Sunday, 6 May 2007
A Day in the Life of a Kiosk Owner
There’s a wonderful institution in England called the Corner Shop. You rarely have to walk more than 5 minutes until you come across one, open from early till late, seven days a week, with all the chocolate bars, newspapers and cartons of milk that you could ever need. Owning a Corner Shop is a trade particularly popular with Britons of Asian descent - which means you can normally get whatever you need even on Christmas Day! Corner Shop owners are considered hard working, upstanding members of society, who, together with accountants and undertakers, provide the rest of us with life’s most important services.
Israel doesn’t have Corner Shops. It has Kiosks. The kiosk on our street backs on to a small park, making it an absolute goldmine. Throughout the summer, hundreds of children and parents wander around the park, all hungry for ice cream and thirsty for chocolate milk. Over the winter, the owner made some changes to boost business, ahead of the summer surge. He started by knocking a hatch though the back wall of the kiosk so that he'll face the park (which he never opens). He then painted his new kiosk… pink. And finally he painted a “No Parking” marking on the road outside of his kiosk so no one should block his view of the street. Genius.
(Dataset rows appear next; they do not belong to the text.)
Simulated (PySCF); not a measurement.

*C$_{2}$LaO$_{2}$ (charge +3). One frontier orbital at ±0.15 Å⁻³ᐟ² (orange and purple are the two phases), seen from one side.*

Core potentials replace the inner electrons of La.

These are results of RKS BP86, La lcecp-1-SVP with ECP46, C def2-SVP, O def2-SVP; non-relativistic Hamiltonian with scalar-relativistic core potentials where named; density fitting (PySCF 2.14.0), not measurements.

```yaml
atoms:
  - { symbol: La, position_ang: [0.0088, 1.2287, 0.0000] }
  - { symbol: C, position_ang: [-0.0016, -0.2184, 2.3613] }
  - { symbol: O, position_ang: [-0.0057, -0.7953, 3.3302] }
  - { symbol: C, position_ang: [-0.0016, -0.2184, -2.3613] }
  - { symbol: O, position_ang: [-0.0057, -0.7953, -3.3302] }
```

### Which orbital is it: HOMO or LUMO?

As if the Knesset made it mandatory, every kiosk – however big or small – has its own satellite dish, along with all the sports channels. This helps explain the mystery of why the kiosk owner stays open so late, even when most people are home for the night. Every evening, he and a few of his mates do precisely what they would do at home, but without their nagging wives reminding them to wash the dishes, put the kids to bed and fix the wobbly door knob. The chevra sit around the kiosk’s little table, and enjoy 90 minutes of uninterrupted pleasure. The kiosk owner knows that however little trade he’ll get that evening, he is guaranteed to sell 5 packets of cigarettes and a kilo of garinim.
Beyond selling today’s copy of Maariv and Yediot, and tickets for this week’s Lotto and Totto, most people assume that there’s more to the kiosk owner than meets the eye. No one really knows how the kiosk owner makes his money but let’s just say, it’s not how Mr. Patel does it.